There are a lot of reasons that this breakdown in learning might be taking place, but there's one, in particular, that's regularly misunderstood. Essentially, we think that athletes should be able to learn whatever we teach them.
Reality is much more complicated.
Enter: the zone of proximal development. This isn't a cure-all for coaching, but it's a way of more accurately assessing what your athletes (or any performer, really) are ready for in their learning and helping to make that learning accessible.
Learning and the Goldilocks Principle
How many times has a practice task you've designed:
Asked an athlete to remember/do 3+ things.
Required a skill that hasn't been rehearsed recently.
Relied heavily on recall or past coaching experiences.
These features are common in a normal sports practice, yet the task design makes several assumptions about what the athlete is capable of. The task that you designed that meets these criteria is HARD!
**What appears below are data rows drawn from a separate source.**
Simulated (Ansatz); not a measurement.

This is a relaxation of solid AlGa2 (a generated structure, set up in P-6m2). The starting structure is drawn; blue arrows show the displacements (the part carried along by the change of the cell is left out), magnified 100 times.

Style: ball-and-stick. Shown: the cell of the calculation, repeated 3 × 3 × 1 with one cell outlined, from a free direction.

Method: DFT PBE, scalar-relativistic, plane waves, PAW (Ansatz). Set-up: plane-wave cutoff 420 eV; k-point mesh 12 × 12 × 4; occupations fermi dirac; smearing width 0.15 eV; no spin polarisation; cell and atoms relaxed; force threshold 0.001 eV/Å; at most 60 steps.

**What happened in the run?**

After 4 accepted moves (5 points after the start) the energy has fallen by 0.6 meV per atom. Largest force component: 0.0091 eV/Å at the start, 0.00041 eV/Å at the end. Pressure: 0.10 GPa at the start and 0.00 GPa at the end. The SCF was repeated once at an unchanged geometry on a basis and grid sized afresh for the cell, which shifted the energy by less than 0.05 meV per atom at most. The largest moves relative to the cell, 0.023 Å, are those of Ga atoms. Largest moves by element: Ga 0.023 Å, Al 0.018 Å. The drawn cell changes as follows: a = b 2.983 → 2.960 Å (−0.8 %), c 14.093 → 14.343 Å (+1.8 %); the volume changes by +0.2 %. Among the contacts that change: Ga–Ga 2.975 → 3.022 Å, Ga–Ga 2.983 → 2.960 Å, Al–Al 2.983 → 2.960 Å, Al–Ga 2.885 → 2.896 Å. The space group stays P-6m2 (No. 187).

We need to back up a step.
Before we teach anything, we need to ask: Is this task too easy, too hard, or just right?
Assess task difficulty
If you had to guess how many athletes could readily perform the task you're asking them to do, what percentage would be able to do it right away? What percentage would not be able to do it at all? What percentage would have to work hard, but could get there?
If too many can do it right away, you'll get boredom.
If not enough can do it at all, you'll get apathy or worse, withdrawal and quitting.
You want to get it just right.
Numerically, just right looks like 70-80% of your athletes needing to put in some hard work to get it done. For the other 20-30%, your attention can be put on building the skills the athletes need to join the larger group or extending the existing task to a slightly harder level for those who would excel right away.
Understand the Zone
Based on an accurate assessment of what your athletes are capable of right now, you can build the scaffolding and steps to what you'd ultimately like them to accomplish. This requires deliberate planning and sequentially introducing concepts and skills, revisiting those concepts and skills often and spaced appropriately, and regularly gauging your athletes' sense of competence in their performance.
For the Zone of Proximal Development to work for you, you have to regularly assess the real skill development of your athletes. If they're unable to do something you're asking them to do, it's highly unlikely that they just "don't get it" or "can't do it." It's much more likely that there's a gap between what they can do, and what you're asking them to do.
The Zone of Proximal Development is about making that gap bridgeable. By understanding what your athletes are capable of, and having a clear picture of the progression of where their skills should go, you can effectively design tasks that keep them engaged and challenged, which makes the learning and skill-building stickier.
Remember your role as a coach
Teaching new skills can be one of the most exciting or one of the most frustrating parts of coaching. Typically, it's frustrating for coaches who over-identify with the progress of their athletes - they take their athletes' failure to execute personally.
Your job isn't to make it so that everyone succeeds - your job is to put everyone in a position to be successful. The athlete needs to do the work.
As a coach, your role is to guide the player from their current ability level to the desired ability level. You can't do the learning and the work for them.
What you can do is provide clear, specific feedback about what the athlete needs to do to improve and reach the desired destination.
You're bridging the gap between where your athletes are and where they need to be, which is the essence of great coaching.
Reflective Questions
Are your tasks too hard, too easy, or just right?
How can you better scaffold the skills you'd like athletes to learn?